I Had A Meltdown Today

I do not get them often, but when I do, they're doozies.

This one just happened to coincide with my cardio workout at the gym.  I know, right?  Of ALL the places to have a meltdown, just go ahead and have one inside a public place where people can see you.   Luck was on my side though; the gym was empty except for me.

What led to my meltdown?  A culmination of things actually. 

Today was mother-in-law day.  She was a peach and in a good mood, so she wasn't the issue at all.   One of her grandsons, who works as a cook at the restaurant we frequented, was there today. He was there last week also and I had to draw his attention to come over just so he would say hello to his grandmother.  He barely made eye contact with her, or me for that matter, and couldn't make his exit quick enough.  

I do not know why I had expectations that he would come over on his own accord today but obviously I placed a higher regard for him than I should have.  I caught his attention and smiled thinking oh good, he sees us and will come over.  Wrong.  He stared past me as if I didn't exist.  If he saw me, he had to have seen his 92 yr old grandmother.  Nothing.  No effort what so ever.  As we were leaving I turned at the door and caught his eye again.  He watched us walk out the door. 

I don't give a damn about the disrespect for me, but dammit - he disrespected his grandmother.  And in my opinion, that shit don't fly.  I voiced my disappointment to Ella, who said this, "I'm used to it. Why should he be any different; his brother lives in town and he doesn't call or come over either." 
Utterly inexcusable.

I have several clients/students who are affected by the government shutdown .  Their livelihood is essentially held hostage by the idiots in Washington.  But, it affects more than federal employees.  It affects all of us, even little yoga instructor Sherry.  I have a yoga retreat coming up and response to it has been anything but enthusiastic.  I'm sure that people are worried about the economy and are reluctant to spend money on something considered non-essential - even though it would help them physically and mentally. 

Add to that friends, family (and me with my menopausal hormones) all  dealing with marital, health and job issues and it all became a little too much.

I hit the cross trainer and didn't stop.  I did 5 miles in 1 hr 40 seconds and burned 755 calories doing it.  I also cried doing it.  The universe must've known I needed it because not one soul came in.  I went in to the sauna and continued to sweat and sob - worst 20 minutes ever spent in a sauna.

 I don't allow myself to cry normally.  I prefer to stuff the emotions,  pull myself up by the bootstraps and let the universe determine the outcome. 

But it was cathartic.  I haven't had a good cry in a very, very long time.  I do feel better ...now..  And you know what the bright spot was?  I burned 755 calories during my meltdown. 

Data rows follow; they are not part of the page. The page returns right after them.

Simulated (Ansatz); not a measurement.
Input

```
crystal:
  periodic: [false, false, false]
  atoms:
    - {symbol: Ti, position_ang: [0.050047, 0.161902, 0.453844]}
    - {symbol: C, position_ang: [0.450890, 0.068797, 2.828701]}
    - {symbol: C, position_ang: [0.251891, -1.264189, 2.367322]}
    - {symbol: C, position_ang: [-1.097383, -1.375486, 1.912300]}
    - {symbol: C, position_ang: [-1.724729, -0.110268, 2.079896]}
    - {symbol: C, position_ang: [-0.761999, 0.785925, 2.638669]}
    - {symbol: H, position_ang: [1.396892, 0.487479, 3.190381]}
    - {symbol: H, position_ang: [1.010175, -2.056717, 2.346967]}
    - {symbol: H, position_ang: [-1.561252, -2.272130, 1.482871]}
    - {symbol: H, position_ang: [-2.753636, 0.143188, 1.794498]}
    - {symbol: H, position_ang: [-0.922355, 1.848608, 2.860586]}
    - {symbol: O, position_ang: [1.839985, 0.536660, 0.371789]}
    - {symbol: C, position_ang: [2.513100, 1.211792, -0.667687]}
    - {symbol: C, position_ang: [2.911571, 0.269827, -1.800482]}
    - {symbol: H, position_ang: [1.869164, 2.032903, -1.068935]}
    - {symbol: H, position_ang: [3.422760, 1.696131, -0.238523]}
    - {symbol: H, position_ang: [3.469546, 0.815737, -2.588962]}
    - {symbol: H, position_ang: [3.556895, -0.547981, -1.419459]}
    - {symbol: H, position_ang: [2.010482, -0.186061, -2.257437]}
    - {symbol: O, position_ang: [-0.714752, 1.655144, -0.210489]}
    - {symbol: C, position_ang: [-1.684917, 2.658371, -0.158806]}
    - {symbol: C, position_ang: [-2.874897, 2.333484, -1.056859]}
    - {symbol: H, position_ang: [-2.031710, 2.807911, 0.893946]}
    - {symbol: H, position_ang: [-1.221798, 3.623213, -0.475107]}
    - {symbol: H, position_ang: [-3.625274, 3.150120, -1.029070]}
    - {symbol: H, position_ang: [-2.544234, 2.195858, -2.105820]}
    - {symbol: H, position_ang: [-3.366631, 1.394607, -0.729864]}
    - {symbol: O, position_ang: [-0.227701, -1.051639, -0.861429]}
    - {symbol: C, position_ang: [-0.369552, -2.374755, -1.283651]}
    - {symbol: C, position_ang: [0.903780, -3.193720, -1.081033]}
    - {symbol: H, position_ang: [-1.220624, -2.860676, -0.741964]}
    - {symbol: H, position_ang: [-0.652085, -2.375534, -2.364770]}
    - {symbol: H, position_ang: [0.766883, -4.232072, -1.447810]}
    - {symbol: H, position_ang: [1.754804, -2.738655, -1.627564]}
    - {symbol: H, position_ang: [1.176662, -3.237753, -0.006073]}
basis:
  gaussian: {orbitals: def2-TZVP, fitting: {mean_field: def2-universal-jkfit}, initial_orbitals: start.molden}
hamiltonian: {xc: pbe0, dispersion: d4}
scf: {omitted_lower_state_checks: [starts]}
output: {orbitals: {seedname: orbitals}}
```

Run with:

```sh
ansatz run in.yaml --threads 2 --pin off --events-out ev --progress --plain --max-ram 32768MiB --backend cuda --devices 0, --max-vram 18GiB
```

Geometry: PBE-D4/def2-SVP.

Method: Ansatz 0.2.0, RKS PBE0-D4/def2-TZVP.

"I ask not for a lighter load, but broader shoulders." -Jewish Proverb

Comments

Unknown said…
I just found this blog today. I, of course, follow your yoga blog, but had no idea that you had another! I am so glad to have found it. I can relate to this post in so many ways. Although I have never cried at the gym (rather, not yet), I have had meltdowns exactly like this before. Often in my car. I have to crank it up and just drive and cry. It is cleansing. How fortunate that no one came in so that you really could let it all out, because if someone had come in, you know you would have interrupted that cleanse fest!
I am so lucky to know you, Sherry. Thank you for sharing.